Mr Peat delivered his last report at the organisation's annual meeting this week after six years as chairman.
The ecosanctuary continued to succeed in its goals of ecological restoration and environmental education, but he hoped a kiwi experience programme would be developed to increase the profile of the bird, Mr Peat said.
The experience would offer visitors the chance to see a pair of Haast tokoeka kiwi at dusk, he said.
"The programme would raise the profile for the endangered bird, as well as providing locals and visitors with a rare experience.''
The programme was dependent on the success of a Department of Conservation pest control programme in South Westland.
At present, the ecosanctuary provided a kiwi creche for eight juvenile kiwi, but if a pest eradication project in South Westland was successful the creche would no longer be needed, because risks to the kiwi in their natural habitat would be eliminated and resources could be transferred to the kiwi experience, he said.
The ecosanctuary was liaising with local runanga and the Department of Conservation on the project.
Orokonui Ecosanctuary general manager Chris Baillie said the kiwi experience would provide a vision of what New Zealand used to be like and what it could be like.
"A lot of human Kiwi haven't seen a kiwi, and it is almost easier to see a kiwi in other parts of the world now, believe it or not.''
About 20 adult kiwi lived at the ecosanctuary, but they could be difficult to see, she said.
Mr Peat also hoped a predator control block would be established on a 240ha ridge of Mihiwaka, beside the ecosanctuary.
The area could become a "stepping stone'' for rare flighted species leaving the ecosanctuary.
The predator control block could benefit the South Island kaka and robin, both of which had strong populations within the ecosanctuary, he said.
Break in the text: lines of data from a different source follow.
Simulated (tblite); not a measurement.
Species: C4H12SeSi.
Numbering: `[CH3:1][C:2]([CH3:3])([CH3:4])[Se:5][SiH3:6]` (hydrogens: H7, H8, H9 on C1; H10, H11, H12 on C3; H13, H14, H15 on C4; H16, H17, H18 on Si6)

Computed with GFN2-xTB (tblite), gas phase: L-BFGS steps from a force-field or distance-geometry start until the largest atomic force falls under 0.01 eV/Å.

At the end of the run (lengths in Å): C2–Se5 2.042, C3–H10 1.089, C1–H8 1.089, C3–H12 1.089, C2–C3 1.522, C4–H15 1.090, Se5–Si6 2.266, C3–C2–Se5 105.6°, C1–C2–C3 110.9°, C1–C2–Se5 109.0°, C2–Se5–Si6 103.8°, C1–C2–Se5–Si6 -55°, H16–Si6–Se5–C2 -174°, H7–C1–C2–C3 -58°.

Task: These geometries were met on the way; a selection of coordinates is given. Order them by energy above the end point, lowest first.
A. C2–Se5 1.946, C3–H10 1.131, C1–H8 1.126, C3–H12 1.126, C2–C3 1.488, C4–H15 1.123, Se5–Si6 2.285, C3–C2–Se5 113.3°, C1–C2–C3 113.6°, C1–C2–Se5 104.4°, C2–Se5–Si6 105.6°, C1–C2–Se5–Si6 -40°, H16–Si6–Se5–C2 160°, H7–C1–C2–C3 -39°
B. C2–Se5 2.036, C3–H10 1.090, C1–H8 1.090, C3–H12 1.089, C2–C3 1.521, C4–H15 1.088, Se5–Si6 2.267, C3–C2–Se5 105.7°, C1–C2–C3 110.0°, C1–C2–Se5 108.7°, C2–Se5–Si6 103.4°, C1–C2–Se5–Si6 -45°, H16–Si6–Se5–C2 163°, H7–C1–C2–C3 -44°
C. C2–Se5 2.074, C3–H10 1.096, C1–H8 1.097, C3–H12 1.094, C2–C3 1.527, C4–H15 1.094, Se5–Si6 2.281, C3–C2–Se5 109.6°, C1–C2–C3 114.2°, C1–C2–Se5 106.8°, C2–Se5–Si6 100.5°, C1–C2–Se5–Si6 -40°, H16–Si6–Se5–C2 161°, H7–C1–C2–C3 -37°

"I like to think of it as a corridor; Orokonui to the Octagon sounds pretty good to me.
"Eventually, we might have kaka coming into people's backyards.''
The Otago Natural History Trust's two other trustees, Alyth Grant and Graeme Leith, also stepped down from their roles.
Ms Baillie praised the work of the trustees and their "great knowledge'' of wildlife.
The appointment of new trustees would be announced in about two weeks, she said.